While tonewoods get lots of attention, and rightfully so, many players overlook how bracing affects the sound of an acoustic guitar.
The acoustic guitar’s top plays a big role in creating your sound. Much like a speaker cone, your guitar top is essentially pumping the air — turning vibrations from the strings into pressure waves that eventually reach your ears. If you strum a chord on your acoustic and press down on the top, stopping the main engine, you will hear this for yourself.
The bracing on your soundboard helps control the manner in which it vibrates. A guitar top without bracing would vibrate chaotically, and wouldn’t produce the rich, warm tone you’re looking for. The bracing shapes the way a top will vibrate and gives the guitar its voice.
This is really important! It’s what makes a Guild sound like a Guild or a Breedlove sound like a Breedlove! Subtle differences in bracing can affect a guitar’s voice as much or more than the wood it’s crafted from. Many luthiers spend hours fine tuning their bracing, shaving and sanding each piece to produce a design that really allows the top to resonate in just the right way.

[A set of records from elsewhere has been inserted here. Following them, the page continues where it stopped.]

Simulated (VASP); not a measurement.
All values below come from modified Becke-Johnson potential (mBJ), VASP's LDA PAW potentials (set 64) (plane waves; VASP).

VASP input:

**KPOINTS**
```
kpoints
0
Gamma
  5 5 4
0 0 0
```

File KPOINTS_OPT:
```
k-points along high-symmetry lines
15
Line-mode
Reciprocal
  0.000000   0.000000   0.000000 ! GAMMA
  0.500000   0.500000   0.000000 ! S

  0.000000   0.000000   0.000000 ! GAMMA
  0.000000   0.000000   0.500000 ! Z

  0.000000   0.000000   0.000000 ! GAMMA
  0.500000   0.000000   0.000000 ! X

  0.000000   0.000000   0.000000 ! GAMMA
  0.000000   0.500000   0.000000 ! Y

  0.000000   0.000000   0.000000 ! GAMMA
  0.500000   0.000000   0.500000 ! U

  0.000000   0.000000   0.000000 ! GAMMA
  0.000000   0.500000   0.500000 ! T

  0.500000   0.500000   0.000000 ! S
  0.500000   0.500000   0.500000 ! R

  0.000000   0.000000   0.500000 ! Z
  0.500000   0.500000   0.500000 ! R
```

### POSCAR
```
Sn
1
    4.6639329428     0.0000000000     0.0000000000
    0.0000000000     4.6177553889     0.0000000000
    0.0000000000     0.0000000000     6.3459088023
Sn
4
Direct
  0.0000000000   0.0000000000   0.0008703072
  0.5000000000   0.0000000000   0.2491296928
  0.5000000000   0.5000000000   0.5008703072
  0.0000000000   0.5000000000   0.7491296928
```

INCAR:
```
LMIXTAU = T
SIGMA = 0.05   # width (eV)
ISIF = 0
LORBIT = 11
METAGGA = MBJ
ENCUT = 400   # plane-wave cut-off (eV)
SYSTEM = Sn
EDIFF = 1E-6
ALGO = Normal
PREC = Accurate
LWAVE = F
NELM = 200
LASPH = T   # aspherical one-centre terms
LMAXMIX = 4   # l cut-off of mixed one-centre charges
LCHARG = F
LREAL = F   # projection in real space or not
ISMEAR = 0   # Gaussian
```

Let’s look at the most common bracing patterns. Note that many guitar manufacturers have their own unique version of the designs.
Ladder bracing is simple and old school, with straight bars reinforcing the soundboard. Many old guitars, and I mean really old, have ladder bracing. Before luthiers really understood what was possible, they needed a way to support the tension placed on the soundboard by the strings. Ladder bracing was an obvious solution, but it was also problematic: Ladder-braced tops rarely lasted more than five years before they warped and had to be thrown away.
Some players associate the “boxy” sound of ladder bracing with old blues recordings and, in an effort to emulate that sound, will look for a guitar with that bracing. Ladder bracing is still the standard for traditional archtop guitars, as their thicker tops don’t need the extra support and benefit from the extra freedom to vibrate.
X Pattern Bracing
Today, the standard “X” shaped bracing pattern is by far the most common for steel string guitars. It was invented by Martin in the 1920s, and it creates a classic sound. There are many variations on the “X” pattern, but visually the X will stand out in most designs. There is a lot of debate among luthiers on the advantages of various forms of X bracing. For a more detailed look at Martin’s bracing patterns click here.
Classical and other nylon stringed guitars will most often use fan bracing. Because the nylon strings create less tension, less support is needed in bracing the soundboard. This allows luthiers to use a lighter bracing style and a thinner top as well. Fan bracing on a steel stringed instrument just wouldn’t provide the necessary support.
Hybrid Bracing Patterns
Jean Larrivee was one of the first luthiers to try combining Martin’s X bracing pattern with the fan bracing patterns of nylon string guitars. The design uses an elongated X and tone bars running at about a 45 degree angle. Today a much refined version of this bracing pattern is used to create their distinctive sound. Hybrid bracing is also used in many higher end PRS acoustics.
Regardless of the pattern, many custom guitars feature scalloped bracing — a design in which the wood is scooped out near the ends of the brace. By scalloping the braces and removing excess material, each brace still provides the necessary support while allowing the top to vibrate more freely. In turn, this allows for larger frequencies to escape the sound hole and produce more low end.
If you’re in the market for an acoustic guitar, it’s helpful to know the basics of how these instruments work. While you may like the sound of a maple guitar, each brand will have a unique voice, even when the same tonewoods are used.